Saturday, May 09, 2009

Harry Potter: The Exhibition

Flying Ford Anglia
The Flying Ford Anglia from Harry Potter and the Chamber of Secrets.

It's become a bit of a tradition that for Father's Day, Mike takes his dad and my dad to a baseball game. This year to switch things up a bit and give our moms a fun day out, Mike suggested I take our mothers to Harry Potter: The Exhibition that recently opened at the Museum of Science and Industry.

So this afternoon, I packed my mom, mother-in-law, and sister into my Vibe and drove downtown, while Mike and my dad took Braydon out for his first fishing "trip." The bummer is I can't show you anything neat I saw (except for the Flying Ford Anglia that was in the museum's lobby) because of the strict no photography rule and abundance of museum staff at every station of the exhibit. Seriously it was like Fort Knox with museum staff everywhere...and they all spoke with British accents, some real, some fake. I mean, I'd want the exhibit detail if I worked there too because how cool would it be to examine the fine detail of all those movie props each day at work.

It was really interesting to see things in real life, and to hear a bit of behind-the-scenes details from the audio tour. Like seeing how small Harry's outfit was from the last action sequence in The Sorceror's Stone. Seeing all the details put into props that receive no air time like the school books - love, love, love the Basic Defense Against Dark Arts for Beginners - or HoneyDukes sweets (even a quidditch board game I have no recollection of from movie 3, I think).

The display on Gilderoy Lockhart was hilarious. With a bunch of the photos they had Kenneth Brannaugh take in character to hang on his office walls. The boggart cabinet and giant jack in the box from Prisoner of Azkaban was present too. And man, that thing was big and creepy.

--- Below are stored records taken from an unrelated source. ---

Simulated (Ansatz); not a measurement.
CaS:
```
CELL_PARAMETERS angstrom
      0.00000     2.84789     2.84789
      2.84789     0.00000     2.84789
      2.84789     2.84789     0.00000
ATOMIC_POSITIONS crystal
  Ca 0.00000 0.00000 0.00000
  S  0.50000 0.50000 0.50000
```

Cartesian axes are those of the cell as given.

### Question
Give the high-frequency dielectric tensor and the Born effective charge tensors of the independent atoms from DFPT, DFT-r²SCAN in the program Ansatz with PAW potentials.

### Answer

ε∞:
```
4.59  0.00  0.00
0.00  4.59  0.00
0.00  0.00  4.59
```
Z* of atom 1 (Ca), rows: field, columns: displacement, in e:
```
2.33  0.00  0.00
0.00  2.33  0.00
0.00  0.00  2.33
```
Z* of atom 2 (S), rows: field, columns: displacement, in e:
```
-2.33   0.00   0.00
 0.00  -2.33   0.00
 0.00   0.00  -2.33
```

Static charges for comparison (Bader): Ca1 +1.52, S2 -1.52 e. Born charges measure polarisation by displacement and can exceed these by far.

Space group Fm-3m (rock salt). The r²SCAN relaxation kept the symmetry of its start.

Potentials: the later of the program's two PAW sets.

The detail to the costume was amazing, by far my favorite ensemble was Lucius Malfoy's costume from the end of Chamber of Secrets. The detail you can never catch on screen, like his pants being black with red pinstripes. And the moms said that the shirt had fine detailing of serpents on it, but I didn't catch it because I was blown away by the pants!

Seeing the magical creatures and beasts was pretty awesome (though the centaurs looked pretty fake). So life-like with things like feathers individually trimmed and placed by hand into the life-size creature's silcone skin all for the purpose of scanning it to make the digital version. They had a giant Buckbeak there and according to the audio tour, though it didn't do so at the exhibit, had the capability of moving to interact with actors. Fawkes was beautiful in real life, I seriously wanted to pet it, which I guess is why it was in a glass case.

I was surprised by how fake the fake food looked, though.

It was also exciting to see a Weasley sweater and Ron's handknit blanket which was a wonderful patchwork of squares. I really wanted to touch it as it looked like it had been semi-felted. Sadly though Ron's Animal Cracker hat didn't make an appearance.

The only question I walked away with is Robbie Coltrane really that big? Hagrid's costume was enormous, I just thought they used camera trickery to make Hagrid appear twice as tall as the average man, and three times as wide.

Viewing the exhibition makes me really excited for The Half Blood Prince to be released in July! Just adding to the anticipation that started to build a couple weeks ago when the full length trailer was released. I know time really does fly, but it sure does feel a long way from now.



P.S. It was cute to see a few kids come dressed in Hogwarts robes! At the sorting of a select few that occured before we could enter the exhibition, there was one girl that was very Hermoine-ish and then a little boy, though not dressed in robes, was so eager to sit on the sorting hat stool but could not get up there because he was so tiny.

4 comments:

JenGoPop said...

Oooo you did go! Sounds like it was an awesome exhibit . . . I wonder if they have curators that keep this stuff in humidity-controlled storage and handle it with white gloves? (No, I didn't wonder that kind of thing before I married a museum technician.) :)

Someday I'm going to crochet me a whomping willow. With real whomping action.